Renault Captur grommet through firewall

Joined
8 May 2025
Messages
32
Reaction score
9
Country
United Kingdom
Hi All,

I have a Renault Captur and want to feed a subwoofer power cable through the firewall to the battery. I've pretty much exhausted my googling skills but there doesn't seem to be any how to's on this. There is a partially accessible large grommet in the passenger footwell, but trying to peel off the rubber boot is impossible as it seems to be held in with a plastic fitting. Does anyone know if/how this comes off? Thanks
 
Before you get stuck in, just check that the grommet isn’t actually a multiplug connector - they can look so familiar!
If the grommet is difficult to get out then it’s also difficult to get back in.
If you do find a suitable grommet and there’s some space, I usually pierce the grommet in situ and feed the wire through.....depending on the cable size of course.
John
 
Thanks John. I can't get a picture, but yes I didn't want to remove and then find I couldn't get it back on, and then have water and/or fumes coming in the cabin! I also don't like drilling through something when I don't know what's on the other side. It would be just my luck that I'd drill through part of the wiring loom. I will keep trying to find a different route; I've done this on 3 previous cars and never had as much trouble
 
HayMaker - BTW, what setup are you going to run?
Just cheap and basic. I have already fitted a 2-DIN JVC which already sounds miles better (still with stock speakers). I have a Phoenix Gold underseat sub to fit. This Renault is a right pain, not even the stock radio shelf accepts a standard size stereo cage so I had to cut to fit. And the aftermarket facias only seem to come in 9 inch for Chinese units and not 2-DIN size. But, it's in and it works
 
Just cheap and basic.
Thanks.
I have already fitted a 2-DIN JVC which already sounds miles better (still with stock speakers). I have a Phoenix Gold underseat sub to fit.
You’re lucky.

Typically when people change the factory head unit for an aftermarket one they tend to be dissatisfied with the sound quality.

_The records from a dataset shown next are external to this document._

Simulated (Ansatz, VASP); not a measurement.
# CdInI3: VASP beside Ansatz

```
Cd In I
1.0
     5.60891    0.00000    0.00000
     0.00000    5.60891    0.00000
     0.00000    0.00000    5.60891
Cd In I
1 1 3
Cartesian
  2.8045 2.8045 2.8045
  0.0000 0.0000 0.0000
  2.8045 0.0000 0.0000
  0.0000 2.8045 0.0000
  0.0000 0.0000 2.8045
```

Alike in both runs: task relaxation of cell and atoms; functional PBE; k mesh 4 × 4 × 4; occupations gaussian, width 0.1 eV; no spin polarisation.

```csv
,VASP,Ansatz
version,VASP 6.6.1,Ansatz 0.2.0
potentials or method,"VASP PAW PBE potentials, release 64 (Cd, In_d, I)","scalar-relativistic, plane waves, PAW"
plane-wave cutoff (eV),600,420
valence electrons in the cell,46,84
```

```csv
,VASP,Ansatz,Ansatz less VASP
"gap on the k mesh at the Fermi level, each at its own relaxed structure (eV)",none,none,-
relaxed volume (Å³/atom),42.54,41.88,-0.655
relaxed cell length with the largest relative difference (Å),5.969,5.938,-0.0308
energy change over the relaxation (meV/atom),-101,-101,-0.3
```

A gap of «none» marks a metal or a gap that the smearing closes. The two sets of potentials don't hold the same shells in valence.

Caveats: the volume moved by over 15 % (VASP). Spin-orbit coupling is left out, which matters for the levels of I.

You see, factory head units rely on heavy EQ,ing to sound good with the 5 inch (or so) paper speakers, and once you swap with an aftermarket headunit, the equaliser settings are much different to before and the speakers end up sounding either quieter or much muddier.

Be sure not to crank the volume too loud, your new headunit is capable of delivering more power to the door speakers/tweeters, otherwise you’ll blow them up.
This Renault is a right pain, not even the stock radio shelf accepts a standard size stereo cage so I had to cut to fit. And the aftermarket facias only seem to come in 9 inch for Chinese units and not 2-DIN size. But, it's in and it works
I’m guessing RCA’s from the aftermarket stereo?

Did you lose any functionalities?

Is an underseat subwoofer better than factory speakers? Assuming it’s a modern car.

Depends on your listening experiences though. Do you like waking up the neighbourhood? Or do you like a bit of punch to your music?

You could have still managed with the factory head unit, with a LOC converter, but often the factory units EQ and filter out LFE.

Which can sometimes (although rarely be a PIA.

So why did you change for a aftermarket head unit? What benefit will it provide?

In fact, I had a 12 inch subwoofer once, connected to the factory unit, I had to add a DSP inline to reconfigure the preset equaliser.
 
Last edited:
The aftermarket stereo did sound muddy and muffled at first, but there are loads of tweaking options on the JVC, not just EQ but car size, speaker size etc. now it sounds good. I like a sub because I like metal, and bass heavy electronic stuff sometimes. In the past I've got just the sound I want by letting the sub handle the low frequencies it's designed for, and the factory speakers take the mods and highs.

Also the main reason for a new head unit was Bluetooth. The Medianav is shocking, only connects to BT half the time, whereas the JVC is seamless every time
 
I have pierced car grommets in the past when fitting car alarms.
I found that a cheap biro case made a handy funnel like tool to feed cable through a grommet.
Use a scalpel to make a cross cut and push the “nib “ end into the grommet.
Then feed the wire into the pen body.